- Friday, September 28, 2012

THE CASE OF THE DEADLY BUTTER CHICKEN
By Tarquin Hall
Simon and Schuster, $24, 352 pages

It’s very difficult to resist a book about a deadly butter chicken, especially when it boasts characters such as Face Cream, Tubelight and Chanel No. 5, who are also in pursuit of a stolen moustache.

This isn’t so much a mystery as an Indian romp led by Vish Puri, the private detective also known as Chubby, who tantalizes readers with recipes for the delectable Indian dishes he gobbles up on page after page. Including the one for the poisoned chicken.

However, it has to be kept in mind that despite all the fun and ribaldry, Tarquin Hall is as much historian as humorist and he evokes the India where he lives and which he obviously loves, presenting it as a vivid world of color and savory fragrances with traditions still linked to the years of British colonization. He blends a puckish humor with recollections of the suffering during the 1947 British partition of India and Pakistan, the ensuing brutality and the lingering bitterness.

And one of Mr. Hall’s most engaging characters is Mummy-ji, a redoubtable lady who is Puri’s mother and a better detective than he is. She also has a colorful background, suddenly disclosed to her son, of the violent years when she was a volunteer for the Indian Relief and Recovery Operation, a group that devoted itself to rescuing Hindu and Sikh women who had been abducted to Pakistan. Knitted through pages of bizarre events that include Puri’s favorite recipes are Mummy-ji’s shocking revelations that ultimately solve the mystery of who poisoned the chicken that killed the man who ate it.

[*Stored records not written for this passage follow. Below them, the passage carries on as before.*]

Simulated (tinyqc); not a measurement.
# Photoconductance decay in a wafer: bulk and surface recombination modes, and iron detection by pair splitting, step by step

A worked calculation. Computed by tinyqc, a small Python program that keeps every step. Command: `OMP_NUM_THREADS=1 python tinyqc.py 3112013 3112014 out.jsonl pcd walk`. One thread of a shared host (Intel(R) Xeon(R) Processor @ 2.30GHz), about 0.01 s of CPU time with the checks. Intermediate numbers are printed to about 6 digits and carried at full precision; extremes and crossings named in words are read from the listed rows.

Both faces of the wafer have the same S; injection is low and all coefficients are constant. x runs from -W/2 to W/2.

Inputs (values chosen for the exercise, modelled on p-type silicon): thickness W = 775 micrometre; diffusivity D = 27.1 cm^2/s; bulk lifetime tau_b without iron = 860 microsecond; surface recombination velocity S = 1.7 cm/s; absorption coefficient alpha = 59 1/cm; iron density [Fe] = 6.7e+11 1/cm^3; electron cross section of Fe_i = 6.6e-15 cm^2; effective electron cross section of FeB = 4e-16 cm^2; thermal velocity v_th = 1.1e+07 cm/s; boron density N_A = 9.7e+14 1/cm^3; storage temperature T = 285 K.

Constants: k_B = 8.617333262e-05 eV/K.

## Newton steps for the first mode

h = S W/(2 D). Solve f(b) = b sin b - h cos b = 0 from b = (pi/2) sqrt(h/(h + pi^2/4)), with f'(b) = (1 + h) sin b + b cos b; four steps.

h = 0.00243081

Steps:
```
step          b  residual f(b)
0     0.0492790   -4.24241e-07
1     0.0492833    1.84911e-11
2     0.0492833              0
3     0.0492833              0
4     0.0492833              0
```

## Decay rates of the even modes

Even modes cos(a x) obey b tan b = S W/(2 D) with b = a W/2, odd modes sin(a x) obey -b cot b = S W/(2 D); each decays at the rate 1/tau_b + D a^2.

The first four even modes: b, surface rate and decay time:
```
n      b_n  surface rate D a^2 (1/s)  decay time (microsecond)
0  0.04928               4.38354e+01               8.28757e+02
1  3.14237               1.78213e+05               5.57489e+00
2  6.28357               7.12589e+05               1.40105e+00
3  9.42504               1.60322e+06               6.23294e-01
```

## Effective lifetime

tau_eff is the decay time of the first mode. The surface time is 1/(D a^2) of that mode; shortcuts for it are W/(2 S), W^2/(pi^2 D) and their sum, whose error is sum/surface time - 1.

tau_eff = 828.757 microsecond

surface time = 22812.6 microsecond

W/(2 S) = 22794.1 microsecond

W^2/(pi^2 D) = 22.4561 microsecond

Puri’s assorted investigators sound like a musical comedy team, and the author indulges his taste for satire in the case of the stolen moustache. Since Puri himself prides himself on possessing a magnificent moustache of his own, he empathizes with Satya Pal Bhalla, a bureaucrat whose ambition in life is to have his “thirteen foot leviathan” of a moustache qualify for the Limca Book of Records.

Then tragedy strikes.

“Now it seemed his career was over His moustache’s left tendril had been completely shorn off, leaving the right section still curled around his cheek like a Danish pastry.”

Puri is hired to find the moustache vandal, but he is distracted by the case of the deadly chicken. Fareem Khan, elderly father of a prominent Pakistani cricketer collapses in the middle of a banquet after consuming a butter chicken that has been injected with aconite. Puri is hired on the chicken case by the International Cricket Foundation anti-corruption unit, known as Clean Up Cricket and is grateful because he needs the money. He has a risky encounter with a bookkeeper known as Full Moon who also falls victim to poison. It is at this point that, to her son’s alarm, Mummy-ji takes over the case, and plays a major role in solving the crimes. (And in case anyone gets bored, there is an interlude involving smuggled diamonds and a character called Oily Face.)

In the course of the chicken caper, Puri reluctantly goes to Pakistan, which he has sadly come to view as a “distant disconnected entity.”

Puri who grew up roaming the streets of Delhi, is saddened that although India and Pakistan shared thousands of years of history and a common language, mutual distrust now defined the relationship between the two modern nations. He recalls the richness of the ancient language in which such a simple phrase as “the moon rose” would be rendered “the sorcerer of this world changed his robes.” He is bitter that modern Hindi has been “systematically purged of most of its Persian and Arabic words.” It is this kind of historic reflection by his protagonist that makes Mr. Hall’s story such a rich mixture of nostalgia and memory. However it is the diaries of Mummy-ji’s life when she rescued and saved abused women that become not only the answer but a reminder of times that still live in the minds of those who survived them.

These are memories that feed the need for vengeance. Memories that led after many years to using a butter chicken to bring about the death of an evil man. And it is Mummy-ji who knows who poisoned the chicken. She doesn’t blame the poisoner.

With the major case solved, Puri resolves the mystery of the vandalized moustache, which is more poignant than criminal, and goes back to worrying about his weight. Urged by his wife to lose a few pounds, he has tricked her by rigging the scales and gone on eating.

Constantly, Puri eats. He wolfs down forbidden aloo tikki (fried spicy potato patties) and provides every detail on how to make Mummy’s most excellent Punjabi curry, not to mention deadly delicious butter chicken. Without the poison.

Muriel Dobbin is a former White House and national political reporter for McClatchy newspapers and the Baltimore Sun.